📘
📘
📘
📘
Notes
Natural Language Processing
Search
⌃K

# Regular Expressions

Formal Languages, Regular Expressions, Automata and Transducers

## Formal Language = Set of Strings of Symbols

A Formal Language can model a phenomenon, e.g. written English
Examples: All combinations of the letters, any number of As, followed by any number of Bs, mathematical equations, all the sentences of a simplified version of written English, a sequence of musical notation (e.g., the notes in Beethoven's 9th Symphony), etc.

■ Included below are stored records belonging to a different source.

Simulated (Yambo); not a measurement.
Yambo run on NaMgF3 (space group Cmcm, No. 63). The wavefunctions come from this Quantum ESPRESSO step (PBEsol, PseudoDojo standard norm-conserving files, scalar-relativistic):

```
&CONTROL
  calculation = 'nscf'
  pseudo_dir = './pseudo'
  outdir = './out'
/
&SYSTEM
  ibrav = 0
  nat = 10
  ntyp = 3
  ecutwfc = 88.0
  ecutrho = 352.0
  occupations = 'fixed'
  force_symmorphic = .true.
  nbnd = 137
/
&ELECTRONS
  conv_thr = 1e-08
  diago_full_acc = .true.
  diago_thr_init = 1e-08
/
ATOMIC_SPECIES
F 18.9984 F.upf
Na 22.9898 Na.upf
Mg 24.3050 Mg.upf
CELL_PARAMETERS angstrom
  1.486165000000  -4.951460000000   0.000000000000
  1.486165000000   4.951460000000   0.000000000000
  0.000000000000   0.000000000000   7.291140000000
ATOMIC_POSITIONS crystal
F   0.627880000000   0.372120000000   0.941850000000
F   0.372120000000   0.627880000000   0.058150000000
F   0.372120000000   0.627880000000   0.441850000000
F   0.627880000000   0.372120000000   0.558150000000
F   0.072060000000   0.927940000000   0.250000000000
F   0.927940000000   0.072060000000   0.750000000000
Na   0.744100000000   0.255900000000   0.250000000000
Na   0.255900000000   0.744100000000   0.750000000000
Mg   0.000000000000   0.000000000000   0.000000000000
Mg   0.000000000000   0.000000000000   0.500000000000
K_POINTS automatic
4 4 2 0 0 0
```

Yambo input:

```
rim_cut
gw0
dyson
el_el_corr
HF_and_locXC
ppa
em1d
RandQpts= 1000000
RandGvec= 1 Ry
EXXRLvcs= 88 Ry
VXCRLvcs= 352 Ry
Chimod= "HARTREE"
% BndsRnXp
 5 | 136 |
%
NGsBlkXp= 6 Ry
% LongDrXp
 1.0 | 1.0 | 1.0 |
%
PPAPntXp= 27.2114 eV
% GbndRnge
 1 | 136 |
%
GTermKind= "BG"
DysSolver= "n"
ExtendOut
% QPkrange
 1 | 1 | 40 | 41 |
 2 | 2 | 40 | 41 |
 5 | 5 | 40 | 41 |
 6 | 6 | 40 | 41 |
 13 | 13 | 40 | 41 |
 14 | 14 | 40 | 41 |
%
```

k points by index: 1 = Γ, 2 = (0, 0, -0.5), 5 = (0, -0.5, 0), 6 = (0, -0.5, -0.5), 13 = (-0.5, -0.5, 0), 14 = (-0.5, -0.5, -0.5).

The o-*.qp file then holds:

### What is a Formal Grammar for?

A formal grammar: a set of rules that match all and only instances of a formal language. A formal grammar defines a formal language.
In Computer Science, Formal grammars are used to generate and recognize formal languages (e.g., programming languages)
• Parsing a string of a language involves:
• Recognizing the string and
• Recording the analysis showing it is part of the language
• A compiler translates from language X to language Y, e.g.,This may include parsing language X and generating language Y
• If all natural languages were formal languages, then Machine Translation systems would just be compilers

### A Formal Grammar Consists of

#### N: a Finite set of non-terminal symbols

Symbols that can be replaced by other symbols

#### T: a Finite set of terminal symbols

Symbols that cannot be replaced by other symbols

#### R: a set of rewrite rules

Replace the symbol sequence XYZ with abXzY: XYZ → abXzY

#### S: A special non-terminal that is the start symbol

Marks the start of the language

## The Chomsky Hierarchy

Type0 ⊇ Type1 ⊇ Type2 ⊇ Type3

### Type 0: No restrictions on rules

Equivalent to Turing Machine, general system capable of simulating any algorithm.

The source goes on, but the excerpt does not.